Opinion by
Judge Coeer :Sec. 335 of the Criminal Code provided that a judgment in a criminal prosecution “shall not be reversed for an error of the court in instructing or in refusing to instruct the jury, unless the bill of exceptions contains all the instructions given by the court to the jury, and. unless it shall thereupon appear that the law applicable to the case was not correctly and fairly given to the jury.”
*580The bill of exceptions in this case does not contain any of the instructions given by the court, but it contains a statement to the effect that the court instructed the jury as to the law of murder, but failed to instruct them as to the law of manslaughter. It is the duty of the court on trial of a prisoner for murder to instruct the jury as to the law of manslaughter, especially in a case like this; but whether the statement in the bill of exceptions would warrant us in reversing-the judgment on that ground alone it is not necessary now to decide.
After the commonwealth had proved the shooting of Mountjoy by the appellant, and after a witness had stated that he had also shot one Davis, the witness was asked: “What did Highly shoot and wound Davis for?” The appellant’s counsel objected to the question, but the court overruled the objection and permitted the witness to answer, to which the appellant excepted. The witness stated that when the shooting commenced (that is, when the appellant commenced shooting at Mountjoy) Davis ran out at the back door and came around the house to the front, and was passing by the house toward the road when the prisoner shot him, the ball entering his mouth and coming out near his ear.
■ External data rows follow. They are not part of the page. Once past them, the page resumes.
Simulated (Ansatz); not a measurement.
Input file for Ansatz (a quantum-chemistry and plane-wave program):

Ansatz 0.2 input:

The evidence should not have been admitted. The prisoner was not on trial for shooting Davis, and the evidence admitted on that subject was calculated to prejudice his substantial rights, by strengthening the evidence of malice furnished by the other facts and circumstances in evidence in the cause. The evidence of the shooting of Davis was not admissible as a part of the res gestae. The prisoner was being tried for the alleged murder of Mountjoy, and if acquitted might have been immediately put upon trial for -wounding Davis, and if he had been, he could not have pleaded the acquittal in the first prosecution in bar of the second.
We are, therefore, of the opinion that for the error indicated the judgment must be reversed, and the cause remanded for a new trial.
The instructions not having been made a part of the record by bill of exceptions or otherwise, we do not reverse for error in giving or refusing instructions; but as the case must go back to be retried it is proper to call attention to some omission's in the instructions copied and sent up by the clerk, and which purport to have been given in the cause, and to suggest that if these are the only instructions given they failed to give to the jury the whole law of the case.
The jury should have been told that if on all the evidence they had a reasonable doubt whether the prisoner had been proven guilty, they should find him not guilty; the converse of the instructions fol*581lowing that in which murder was defined should also have been given, as well as the law of manslaughter and of self-defense; and the jury should also have been told that if they found the defendant guilty, but had, on all the evidence, a reasonable doubt whether he was guilty of murder or manslaughter they should find him guilty of the latter crime.
D. Ellis Conner, for appellant. T. E. Moss, for appellee.Judgment reversed.